Researchers and labs around the world have started building larger quantum computers, seeking to unlock the promise of faster processing.

“In theory, quantum computers can take over where traditional computers would run out of processing power,” said Brad Tousley, president of Raytheon BBN Technologies. “Quantum computers are particularly good at solving critical optimization problems. One example would be for a computer-aided design of a large system like an aircraft. Quantum computing allows for a more finite analysis of something like a wing shape than ever before. Fundamental everyday processing optimization is the first problem we’d like to tackle with quantum computing.”

The technical limitation has been the background noise that causes qubits to lose memory, creating errors in the processing. While other researchers see the noise as a problem, Fong and his team see opportunity.

Their method works a little like a highway, where superconducting charges play the role of cars. In principle, they can move very fast without bumping into each other. Background noise is like a broken-down car in the center lane – it breaks the flow of traffic.

“The interruption could destroy the data in quantum computing applications,” Fong said. “However, we can utilize this same phenomenon to detect a single photon, allowing the traffic to continue to speed along.”

The discovery is part of a research effort at Raytheon BBN Technologies, a subsidiary of Raytheon Intelligence & Space. Raytheon BBN has been providing advanced technology research and development for more than 70 years, often serving as a crucial link between the military and researchers at universities. As an example, it was one of the first nodes in the ARPANET, the precursor of the internet funded by the Defense Advanced Research Projects Agency, or DARPA. Scientists at Raytheon BBN work in broad-reaching portfolios, while quantum engineering and supercomputing continue to show promise for next-generation capabilities.

“This discovery is going to open up quantum processors to be connected like never before,” Tousley said. “The next step is characterizing performance and scaling up to more than one device in parallel or linking multiple devices.”

The Raytheon BBN team believes they have the systems engineering expertise to take this basic research to more practical applications.

“We’ve filled a technological void with the first Josephson junction to detect a single photon,” said Fong. “It’s an enabling technology for networking, communication, and computation. We are really just scratching the surface.”

 

 

Cambridge researchers shine a light on how federated learning evolves towards being environmentally friendly

Training the artificial intelligence models that underpin web search engines, power smart assistants, and driverless cars consumes megawatts of energy and generate worrying carbon dioxide emissions. But new ways of training these models are proven to be greener.

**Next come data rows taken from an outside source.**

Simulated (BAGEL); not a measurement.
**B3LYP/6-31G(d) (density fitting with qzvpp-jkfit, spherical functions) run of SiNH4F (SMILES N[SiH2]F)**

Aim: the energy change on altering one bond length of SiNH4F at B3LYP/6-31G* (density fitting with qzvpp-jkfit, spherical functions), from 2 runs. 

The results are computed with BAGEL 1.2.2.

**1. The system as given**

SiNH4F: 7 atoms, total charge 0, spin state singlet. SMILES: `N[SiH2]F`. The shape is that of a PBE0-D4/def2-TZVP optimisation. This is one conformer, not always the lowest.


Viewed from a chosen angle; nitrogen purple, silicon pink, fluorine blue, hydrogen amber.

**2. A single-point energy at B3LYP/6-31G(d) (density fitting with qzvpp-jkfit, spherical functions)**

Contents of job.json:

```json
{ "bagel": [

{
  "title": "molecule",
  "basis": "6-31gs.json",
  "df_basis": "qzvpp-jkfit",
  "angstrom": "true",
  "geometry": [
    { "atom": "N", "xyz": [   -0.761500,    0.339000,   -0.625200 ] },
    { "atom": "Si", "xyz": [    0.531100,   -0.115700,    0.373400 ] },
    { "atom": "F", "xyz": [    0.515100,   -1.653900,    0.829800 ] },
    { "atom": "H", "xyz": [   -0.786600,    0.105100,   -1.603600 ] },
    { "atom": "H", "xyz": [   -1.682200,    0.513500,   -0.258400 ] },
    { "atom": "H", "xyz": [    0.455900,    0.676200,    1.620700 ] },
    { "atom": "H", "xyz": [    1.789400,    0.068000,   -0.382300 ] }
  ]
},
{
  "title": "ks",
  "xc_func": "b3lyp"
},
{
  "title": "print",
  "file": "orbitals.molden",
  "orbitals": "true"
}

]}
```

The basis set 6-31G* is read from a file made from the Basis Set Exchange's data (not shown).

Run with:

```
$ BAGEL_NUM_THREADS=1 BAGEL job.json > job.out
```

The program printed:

Artificial intelligence models are used increasingly widely in today's world. Many carry out natural language processing tasks - such as language translation, predictive text, and email spam filters. They are also used to empower smart assistants such as Siri and Alexa to 'talk' to us, and to operate driverless cars.

But to function well these models have to be trained on large sets of data, a process that includes carrying out many mathematical operations for every piece of data they are fed. And the data sets they are being trained on are getting ever larger: one recent natural language processing model was trained on a data set of 40 billion words.

As a result, the energy consumed by the training process is soaring. Most AI models are trained on specialized hardware in large data centers. According to a recent paper in the journal Science, the total amount of energy consumed by data centers made up about 1% of global energy use over the past decade - equalling roughly 18 million US homes. And in 2019, a group of researchers at the University of Massachusetts estimated that training one large AI model used in natural language processing could generate around the same amount of CO2 emissions as five cars would generate over their total lifetime.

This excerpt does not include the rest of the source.